The move comes after a Swiss court rejected a bid by members of the International Management Committee – ostensibly, those executive committee members who passed a no-confidence motion last month – to oust president Ching-Kuo Wu.

The ongoing acrimony inevitably raises serious questions over AIBA’s ability to stage a successful World Championships. This year’s edition is scheduled to start in Hamburg on August 25.

The president of AIBA Dr Ching-Kuo Wu talks with Lord Coe in 2012 (PA)
The president of AIBA Dr Ching-Kuo Wu talks with Lord Coe in 2012 (PA)

In a letter to national federations seen by Press Association Sport, AIBA executive director William Louis-Marie writes: “(The) facts strongly indicate that the so-called IMC is working against AIBA, its mission to develop boxing in all its form, and they form a sufficient basis to file a criminal complaint.

“The only wise – and legitimate – decision that the so-called IMC could take would be to mitigate the harm already done to AIBA by withdrawing the request for provisional measures filed… in Lausanne.”

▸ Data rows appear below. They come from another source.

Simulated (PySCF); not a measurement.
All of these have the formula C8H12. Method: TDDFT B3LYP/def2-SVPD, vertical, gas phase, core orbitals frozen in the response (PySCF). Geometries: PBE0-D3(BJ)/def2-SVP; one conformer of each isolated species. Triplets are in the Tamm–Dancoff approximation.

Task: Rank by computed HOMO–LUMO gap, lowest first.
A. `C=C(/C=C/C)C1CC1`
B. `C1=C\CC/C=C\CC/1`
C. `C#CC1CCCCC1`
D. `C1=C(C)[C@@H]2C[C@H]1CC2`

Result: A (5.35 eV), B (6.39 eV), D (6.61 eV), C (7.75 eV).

The no-confidence motion, which was dismissed as unconstitutional by Wu’s camp, triggered an imminent extraordinary congress, at which Wu’s position is set to come under renewed threat. It also led to the AIBA offices in Lausanne being closed for one week while the warring factions sought to establish which was in charge.

Although the IMC lost the latest round in the court battle, its members say it vindicated its right to continue to operate as a recognised committee, both legally and according to AIBA’s own statutes, under the auspices of the executive committee.


The IMC, chaired by AIBA vice-president Franco Falcinelli, who is named in the court documents, has accused Wu’s regime of presiding over a financial crisis which has taken it to the brink of bankruptcy, something Wu vigorously denies.

In response, AIBA officials have questioned the alleged involvement in the IMC’s campaign of two former executive directors, Ho Kim and Karim Bouzidi.

Kim was removed from his position after almost 10 years in charge in 2015, with AIBA subsequently citing financial misappropriation for the decision. Kim denied the allegations in a letter to national federations last year in which he described Wu as “the lowest form of human being”.

Kim was replaced by Bouzidi, who was “re-assigned” midway through the boxing tournament at last year’s Rio Olympics, following a series of high-profile judging controversies.

Both Kim and Bouzidi were copied in on an email from Falcinelli to AIBA staff on July 30, warning that under “no circumstances” should they take into account previous correspondence from Wu.

A further hearing in the AIBA power battle is scheduled for the Swiss courts starting on August 17, but a ruling is not expected until September.